Bank customers offered carbon footprint-tracking app to give them ‘ethical nudges’

Westpac is offering its customers an app to track their carbon footprint through their spending.

The bank is promoting CoGo, which uses their transaction data to estimate their carbon footprints, and deliver little “ethical nudges” by suggesting ways to lower it.

Hundreds, rather than thousands of Westpac customers have so far downloaded the app, but CoGo founder Ben Gleisner wasn’t surprised.

CoGo was offered by British bank Natwest to its customers in September, and the proportion of its customers to download the app had been growing steadily.

”It’s about 2 per cent so far,” Gleisner said. “But it will come in time. People will say, ‘What, you don’t know your carbon footprint?’ It will be socially unacceptable not to understand.”

The CoGo app relies on “open banking” architecture with Westpac customers giving their bank permission to share their transaction data with CoGo.

CoGo’s algorithms analyse users’ spending, and estimate their carbon footprints, but it is only an estimate.

A large part of people carbon footprints is to be found in the production of their food, but as yet neither Countdown nor Foodstuffs had partnered with CoGo, so all the app currently saw was how much a person spent on groceries, not what they spent their money on, said Gleisner, a former Treasury economist.

If users of the app designate themselves as vegetarians, the carbon footprint estimate of their grocery spending was reduced, as meat was more carbon intensive to produce than vegetables.

But Gleisner was working to persuade the two big supermarket chains to partner with CoGo.

“The supermarket that decides to go first on this will be seen as a true leader,” he said. “They are very interested, but they are slowly coming to the table.”

Once people were using the app, they would start getting “ethical nudges” to give them tips on how to reduce their carbon footprints.

The experience with users of the app in Britain, where it had been available for over a year, had shown a large proportion of users were responsive to the ethical nudges, Gleisner said.

 

“In the UK, we have found that 25 per cent of users have adopted a new climate-friendly action. One in four people have done something completely new,” Gleisner said.

 

The nudges would encourage changes of habit, sometimes big ones, such as becoming vegetarian, replacing car journeys with pedal-powered trips, of cutting down on spending on clothes by switching at least partly to buying secondhand.

In time, it could become much more specific, suggesting alternate products with lower carbon footprints.

More than half of the people who have ever downloaded the app and linked their banking data to it, were still using it, Gleisner said.

People using the app could pay money to offset their emissions at the end of each month through it, Gleisner said, allowing them to become carbon neutral.

In time, CoGo would evolve and provide more than just carbon footprints to users, Gleisner said.
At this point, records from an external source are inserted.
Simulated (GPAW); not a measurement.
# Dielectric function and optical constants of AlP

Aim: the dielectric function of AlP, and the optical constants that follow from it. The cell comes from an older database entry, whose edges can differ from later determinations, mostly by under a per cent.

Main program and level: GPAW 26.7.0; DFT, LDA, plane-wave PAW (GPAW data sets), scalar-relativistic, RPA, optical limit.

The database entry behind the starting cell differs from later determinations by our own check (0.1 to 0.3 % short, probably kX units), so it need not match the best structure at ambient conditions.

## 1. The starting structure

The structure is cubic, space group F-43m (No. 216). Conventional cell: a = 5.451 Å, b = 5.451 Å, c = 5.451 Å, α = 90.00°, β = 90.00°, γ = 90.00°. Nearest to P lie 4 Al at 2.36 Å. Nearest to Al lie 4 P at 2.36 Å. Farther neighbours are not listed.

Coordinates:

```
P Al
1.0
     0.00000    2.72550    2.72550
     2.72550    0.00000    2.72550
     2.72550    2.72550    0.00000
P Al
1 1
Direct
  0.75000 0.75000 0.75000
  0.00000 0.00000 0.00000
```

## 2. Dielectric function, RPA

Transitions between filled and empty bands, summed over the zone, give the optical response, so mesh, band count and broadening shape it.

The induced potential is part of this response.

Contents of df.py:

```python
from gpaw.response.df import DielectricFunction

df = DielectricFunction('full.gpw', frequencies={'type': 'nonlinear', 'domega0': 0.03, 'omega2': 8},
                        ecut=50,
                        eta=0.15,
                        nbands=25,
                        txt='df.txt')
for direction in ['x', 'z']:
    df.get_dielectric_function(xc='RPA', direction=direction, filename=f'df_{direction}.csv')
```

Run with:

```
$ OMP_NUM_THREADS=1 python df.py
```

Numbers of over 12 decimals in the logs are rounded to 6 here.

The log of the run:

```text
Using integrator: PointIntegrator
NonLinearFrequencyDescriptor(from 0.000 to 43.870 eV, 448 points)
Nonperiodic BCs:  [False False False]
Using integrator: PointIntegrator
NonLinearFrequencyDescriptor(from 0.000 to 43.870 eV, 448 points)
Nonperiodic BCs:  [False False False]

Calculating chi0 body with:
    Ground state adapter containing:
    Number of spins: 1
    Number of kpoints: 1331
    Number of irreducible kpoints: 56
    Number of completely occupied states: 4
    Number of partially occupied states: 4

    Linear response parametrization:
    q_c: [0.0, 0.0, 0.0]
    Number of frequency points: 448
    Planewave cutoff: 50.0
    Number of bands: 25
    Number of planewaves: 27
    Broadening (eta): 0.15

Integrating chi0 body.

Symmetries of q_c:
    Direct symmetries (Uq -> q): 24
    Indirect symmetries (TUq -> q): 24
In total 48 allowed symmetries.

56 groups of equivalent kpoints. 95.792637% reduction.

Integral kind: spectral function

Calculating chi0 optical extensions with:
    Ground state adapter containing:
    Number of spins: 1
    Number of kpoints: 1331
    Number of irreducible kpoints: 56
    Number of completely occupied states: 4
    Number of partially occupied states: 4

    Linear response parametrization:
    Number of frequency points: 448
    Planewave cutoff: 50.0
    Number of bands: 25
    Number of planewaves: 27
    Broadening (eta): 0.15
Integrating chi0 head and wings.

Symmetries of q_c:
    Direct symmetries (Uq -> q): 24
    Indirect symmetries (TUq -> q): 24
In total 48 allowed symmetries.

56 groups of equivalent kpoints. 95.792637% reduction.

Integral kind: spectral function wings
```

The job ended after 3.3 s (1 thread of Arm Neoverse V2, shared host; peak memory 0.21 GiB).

His plans included providing users with data on which businesses they gave custom to were living wage employers, and which were not.

“If they care about plastic waste in time we will able to track their plastic waste to help them reduce it,” Gleisner said.

“We’ll also do your pension, and your savings,” he said.

“Think about it a one-step shop to live a more ethical – in terms of your own values – life.”

“We call it sustainable living made easy,” he said. “We’re trying to help you live a life that’s more aligned with your values and aspirations.”

Westpac has been working to build a climate-friendly image with customers, and was also a living wage employer.